Why does the 2nd echo work and return 3, whilst the first echo returns nothing? This only seems to fail when I'm indexing arrays.
mbabuskov
9:52 pm on Apr 23, 2011 (gmt 0)
Try it like this:
echo "${'array'.$a[2]}"
Morgan86
9:56 pm on Apr 23, 2011 (gmt 0)
It still doesn't work I'm afraid - thanks for trying. Are there any other ways to reference variables - maybe that is the problem?
mbabuskov
10:02 pm on Apr 23, 2011 (gmt 0)
You could always write:
$str = "array$a".'[2]'; echo $$str;
Morgan86
10:06 pm on Apr 23, 2011 (gmt 0)
Thanks, but unfortunately that doesn't work either. There seems to be something that causes it give an empty output when there is a variable within the array name (which is also a variable).
mbabuskov
10:15 pm on Apr 23, 2011 (gmt 0)
Looks like you're right, I now recall having such problem and I solved it using eval function.

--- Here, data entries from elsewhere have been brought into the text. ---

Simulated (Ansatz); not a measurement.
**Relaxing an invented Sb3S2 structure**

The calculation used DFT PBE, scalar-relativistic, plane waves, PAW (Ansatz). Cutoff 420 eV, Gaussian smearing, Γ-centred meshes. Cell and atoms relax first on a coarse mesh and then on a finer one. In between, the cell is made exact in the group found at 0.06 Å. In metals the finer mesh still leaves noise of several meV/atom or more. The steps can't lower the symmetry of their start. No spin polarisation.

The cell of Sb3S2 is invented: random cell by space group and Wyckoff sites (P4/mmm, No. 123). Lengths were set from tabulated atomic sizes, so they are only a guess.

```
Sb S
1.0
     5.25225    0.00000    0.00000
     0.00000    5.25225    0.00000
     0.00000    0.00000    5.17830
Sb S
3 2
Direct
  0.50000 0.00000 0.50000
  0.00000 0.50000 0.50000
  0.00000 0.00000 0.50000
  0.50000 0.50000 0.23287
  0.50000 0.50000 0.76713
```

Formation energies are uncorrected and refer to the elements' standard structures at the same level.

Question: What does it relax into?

eval('echo $array'.$a.'[2];');
I'm not sure about semi-colon, so this might be the one:
eval('echo $array'.$a.'[2]');
Morgan86
10:18 pm on Apr 23, 2011 (gmt 0)
Brilliant - I think the first of these works - now to see if I can nest the eval function within a variable name!
Morgan86
10:34 pm on Apr 23, 2011 (gmt 0)
Okay, so this function: eval('echo $array'.$a.'[2];'); Works to echo the value.
If I wanted to set a new variable $alpha to be equal to the value outputted by [eval('echo $array'.$a.'[2];'); ] then how would I do this please?
$alpha = ?
Cheers.
mbabuskov
11:01 pm on Apr 23, 2011 (gmt 0)
eval('$alpha = $array'.$a.'[2];');
Morgan86
11:18 pm on Apr 23, 2011 (gmt 0)
Thanks for your help mbabuskov - I think I finally have my function working! Off to bed now.
coopster
1:34 pm on Apr 28, 2011 (gmt 0)
You really don't need to use eval in this case. mbabuskov almost had it on the first attempt. The correction is that you need to assemble the string [php.net] variable name first, then wrap it in the braces:
echo ${"array$a"}[2]; // or for even more readability ... echo ${"array{$a}"}[2];